Intel® Quartus® Prime Software
Intel® Quartus® Prime Design Software, Design Entry, Synthesis, Simulation, Verification, Timing Analysis, System Design (Platform Designer, formerly Qsys)
17056 Discussions

Signaltap: discontinuty length in conditional traces

Altera_Forum
Honored Contributor II
1,538 Views

Is it possible to get signaltap to show a true timeline when conditional storage is enabled? 

 

I'm trying to track down some issues with latency on PCIe requests (which can take 256+ clocks at the best of times) but I think are being stalled for several 100us. 

I can suppress the storing of data while the PCIe request is in progress - but then I've no idea how long it took. 

 

I'm probably looking for something more like the 'transitional mode' of some HP logic analisers.
0 Kudos
10 Replies
Altera_Forum
Honored Contributor II
859 Views

I traced a 32bit clock counter. 

The discrepency is 2156000 counts of the 62.5MHz 'application' clock. 

I make that 34.5ms - far longer than I ever imagined. 

So I don't think they can be 'normal' latency issues. 

I can only imagine that something like a PCIe retrain has happened.
0 Kudos
Altera_Forum
Honored Contributor II
859 Views

 

--- Quote Start ---  

 

I traced a 32bit clock counter. 

 

--- Quote End ---  

 

 

That was what I was about to suggest. I did that for these PCIe related traces (see p17) 

 

http://www.ovro.caltech.edu/%7edwh/correlator/pdf/altera_pcie_analysis.pdf 

 

I was disappointed with the Altera PCIe core, so did not end up using it. Otherwise I might be more help :) 

 

I don't suppose you know someone with a PCIe bus analyzer ... I'm sure one of those would trace the transactions and tell you what is going wrong ... 

 

Worst-case how about a PCIe host that you can control, eg., an ARM or PowerPC root-complex running U-Boot? You could sequentially perform the PCIe enumeration stages and see where it dies. 

 

Cheers, 

Dave
0 Kudos
Altera_Forum
Honored Contributor II
859 Views

It all works 'most of the time', the root-complex is an intel atom board. 

PCIe read bursts usually take 128-256 clocks depending on the actual length. 

Writes are all posted and only have a delay of about 8 clocks + the data transfer clocks. 

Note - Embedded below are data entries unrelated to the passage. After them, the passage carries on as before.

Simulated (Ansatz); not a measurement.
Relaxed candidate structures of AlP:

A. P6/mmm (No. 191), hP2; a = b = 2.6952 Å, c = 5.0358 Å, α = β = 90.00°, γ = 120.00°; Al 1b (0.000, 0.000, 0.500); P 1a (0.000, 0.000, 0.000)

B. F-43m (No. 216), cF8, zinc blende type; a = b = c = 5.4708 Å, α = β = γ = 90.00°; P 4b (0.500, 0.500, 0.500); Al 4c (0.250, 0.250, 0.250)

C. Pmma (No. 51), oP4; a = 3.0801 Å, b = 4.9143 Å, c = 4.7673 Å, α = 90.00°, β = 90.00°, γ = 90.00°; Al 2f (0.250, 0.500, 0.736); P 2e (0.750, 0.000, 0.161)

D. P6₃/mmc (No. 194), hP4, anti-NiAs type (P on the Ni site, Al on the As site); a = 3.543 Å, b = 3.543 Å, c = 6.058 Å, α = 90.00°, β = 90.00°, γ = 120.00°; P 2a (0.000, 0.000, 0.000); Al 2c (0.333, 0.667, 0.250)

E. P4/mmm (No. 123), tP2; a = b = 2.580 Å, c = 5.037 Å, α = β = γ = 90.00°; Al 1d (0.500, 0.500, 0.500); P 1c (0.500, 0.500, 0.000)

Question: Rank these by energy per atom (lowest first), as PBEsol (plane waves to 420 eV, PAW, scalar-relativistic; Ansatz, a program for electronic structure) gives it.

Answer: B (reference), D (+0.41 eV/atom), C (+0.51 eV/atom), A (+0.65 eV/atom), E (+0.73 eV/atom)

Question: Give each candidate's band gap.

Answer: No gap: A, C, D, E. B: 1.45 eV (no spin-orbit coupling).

I've have to write a simple multi-channel dma controller to generate the burst transfers.
0 Kudos
Altera_Forum
Honored Contributor II
859 Views

 

--- Quote Start ---  

It all works 'most of the time', the root-complex is an intel atom board. 

 

--- Quote End ---  

 

Sorry to hear that, that makes it really hard to debug. 

 

 

--- Quote Start ---  

 

PCIe read bursts usually take 128-256 clocks depending on the actual length. 

Writes are all posted and only have a delay of about 8 clocks + the data transfer clocks. 

I've have to write a simple multi-channel dma controller to generate the burst transfers. 

--- Quote End ---  

 

If your PCIe setup allows you to plug in two of your end-point devices, then it might be easier to setup DMA transfers between the two end-points, rather than the end-point to root-complex. 

 

I've used this scheme to debug PCI boards. Eg., I'll put the PowerPC processor on the PCI peripheral boards in reset, and then from the x86 host memmap the PCI board registers, program the DMA controller of one board to transfer to the other, and then read/write to the memory on the PowerPC board. This saves having to write a custom driver, and is "low-level" enough for me to know what is exactly happening. 

 

You could do much the same thing ... 

 

Cheers, 

Dave
0 Kudos
Altera_Forum
Honored Contributor II
859 Views

In our case the linux driver on the x86 host is simple enough anyway. 

It supports: 

1) pread/pwrite through to the fpga BAR space. 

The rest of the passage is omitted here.